FRANKFURT -- When Ferdinand Piech took charge of Volkswagen AG 20 years ago, the carmaker was losing almost 1 billion euros ($1.24 billion) with its sales tied to the fortunes of the European economy.
The 75-year-old VW chairman has now capped a spurt of dealmaking with a 4.46-billion euro agreement to buy the rest of Porsche SE's automaking business, a transaction that will extend the German company's lead as the world's most profitable automaker.
VW generated a record 11.3 billion euros in operating profit in 2011. Piech, whose goal is to surpass General Motors Co. as the world's largest automaker, has transformed VW into a global carmaker of 12 nameplates, ranging from heavy trucks at MAN SE and Scania AB to Audi sedans and Ducati luxury motorcyles.
After an early charge into China orchestrated by the Austrian native, the automaker now generates more sales from the Asian nation than any other market.
Piech is "at the peak of his working career," said Stefan Bauknecht, a Frankfurt-based fund manager for Deutsche Bank investment vehicle DWS. "However, I don't think he will sit down now and let everything be. To bring both MAN-Scania and Porsche under the whole VW umbrella means that the daily work now has to start."
Volkswagen shares rose as much as 7 percent in Frankfurt Thursday in response to the Porsche pact, the structure of which allowed VW to lower a tax bill of 1 billion euros to about 100 million euros.

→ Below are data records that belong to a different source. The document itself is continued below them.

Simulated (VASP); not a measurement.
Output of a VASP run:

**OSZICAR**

The stock has advanced 51 percent over the past five years, compared with a 57 percent decline for Toyota Motor Corp. and a 70 percent slump in Renault SA stock. General Motors Co. during that period went through bankruptcy to restructure.
Chasing GM
After overtaking Toyota as the world's second-largest carmaker last year, Piech has his sights set on GM. His plan is to sell more cars than the Detroit-based company by 2018.